Well, there you have it. I've enjoyed today's taste test, and even grinned a little as I read the previous descriptor. I will no doubt explore some of the other offerings from the Stone Brewing Company in the future. Please remember, enjoy responsibly and NEVER drink and drive.

For more about this or other brews, visit the Stone Brewing Company or arrogantbastard.com. Oh, and by the way, if you're a beer snob like me (and contrary to the label), "You Are Worthy!" Peace.

Stout Beer Jelly

Good morning fellow foodies and beer enthusiasts. Look what I just found ...

It appears that now it's possible to have a stout ale, not just in a glass after work, but also as a part of your breakfast menu options, spread on your favourite bread.

How cool is that?

The jelly is really quite tasty and, yes, apparently it does have a "slight" alcohol content, although I can't imagine it being too much. My only complaint, the 125ml (4oz) jar is far too small. Hopefully it's also available in a larger and more user-friendly size.

For more on this and other similar products, check out their website, winejelly.ca.

Saturday, 25 October 2014

Pothole Filler: No Longer Just for Roadways

"He was a wise man who invented beer."
(attributed to Plato)

If you're a regular on this blog, you may have come to realize that I have developed a passion for exotic craft beers. Thankfully, there's an awesome local establishment known as the Wine Cavern that, besides  having an incredible offering of fine wines and scotch whiskey's, also boasts 1000 beers, including over 700 imported beers. Yup, you read that right; 1000 beers! (No, I haven't sampled them all ... Yet).
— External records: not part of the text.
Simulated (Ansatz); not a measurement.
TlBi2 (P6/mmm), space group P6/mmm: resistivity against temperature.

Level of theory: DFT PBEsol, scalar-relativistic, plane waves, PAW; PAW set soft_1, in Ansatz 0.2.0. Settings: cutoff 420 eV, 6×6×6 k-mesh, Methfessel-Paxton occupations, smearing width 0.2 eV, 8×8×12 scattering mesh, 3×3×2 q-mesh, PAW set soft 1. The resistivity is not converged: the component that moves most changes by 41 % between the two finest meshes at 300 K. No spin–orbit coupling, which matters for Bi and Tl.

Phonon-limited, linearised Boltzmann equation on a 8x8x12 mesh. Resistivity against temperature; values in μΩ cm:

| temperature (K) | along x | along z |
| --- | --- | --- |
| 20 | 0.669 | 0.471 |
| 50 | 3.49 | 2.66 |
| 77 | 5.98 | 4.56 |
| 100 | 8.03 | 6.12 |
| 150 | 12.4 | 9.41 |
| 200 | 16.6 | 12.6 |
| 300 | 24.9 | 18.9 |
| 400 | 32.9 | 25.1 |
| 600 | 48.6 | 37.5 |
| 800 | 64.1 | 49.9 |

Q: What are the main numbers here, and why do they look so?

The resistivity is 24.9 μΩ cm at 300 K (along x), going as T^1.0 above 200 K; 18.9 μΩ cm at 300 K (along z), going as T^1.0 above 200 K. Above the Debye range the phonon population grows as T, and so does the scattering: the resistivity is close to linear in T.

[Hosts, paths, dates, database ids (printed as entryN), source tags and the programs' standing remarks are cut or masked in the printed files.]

While thus far some of my favourite beers have come from central Canada, and specifically Quebec's Unibroue Brewery, I am discovering that there are many yet-to-be discovered other secret breweries in the world of craft beer. With this post we're going to sample a brew from Canada's west coast. One of the features on the Howe Sound Brewery menu is "Pothole Filler." With a name like that, how could my interest not be sparked? The following is a little descriptor of this interesting beer as taken from its label:

"OUR STORY: In 1980, BC's John Mitchell and Frank Appleton pioneered North America's first modern craft brewery at Horseshoe Bay on BC's spectacular Howe Sound, beginning what has become known as the craft brewing renaissance.

"In 1996, John Mitchell helped design the Howe Sound Brewery and worked as our first brewer developing our initial recipes. Known as the "grandfather of microbrewing in Canada," we are proud of his ongoing relationship with our brewery. Today we continue to brew in the craft style, using unfiltered 100% barley mash. We pride ourselves in brewing a diverse selection of flavourful, well-balanced ales. We invite you to enjoy the experience.

"THIS BEER: A strong, thick, black imperial stout brewed with six varieties of roasted malt, wheat, blackstrap molasses, five varieties of hops, yeast and Coast Range water. Brewed as a part of the John Mitchell Series, and in recognition of the women and men who constructed the Sea-to-Sea Highway, from Horseshoe Bay through Squamish, Whistler and Pemberton. Thank You!"

After my first couple sips of Pothole Filler, I wasn't really sure what to think. At 9% alc/vol, it was clearly a stronger tasting stout ale than I've been accustomed to, though I've enjoyed strong beers before. Perhaps it was the molasses that one could clearly distinguish, and yet I didn't find it overbearing. If you enjoy a Guinness-styled stout beer, you'll probably enjoy this one. And seeing as how it comes in a 1-Litre bottle (a little over 1-quart for my American friends), there's plenty in the bottle to give your palate a good opportunity to appreciate it.

But what's a great beer without a great sandwich?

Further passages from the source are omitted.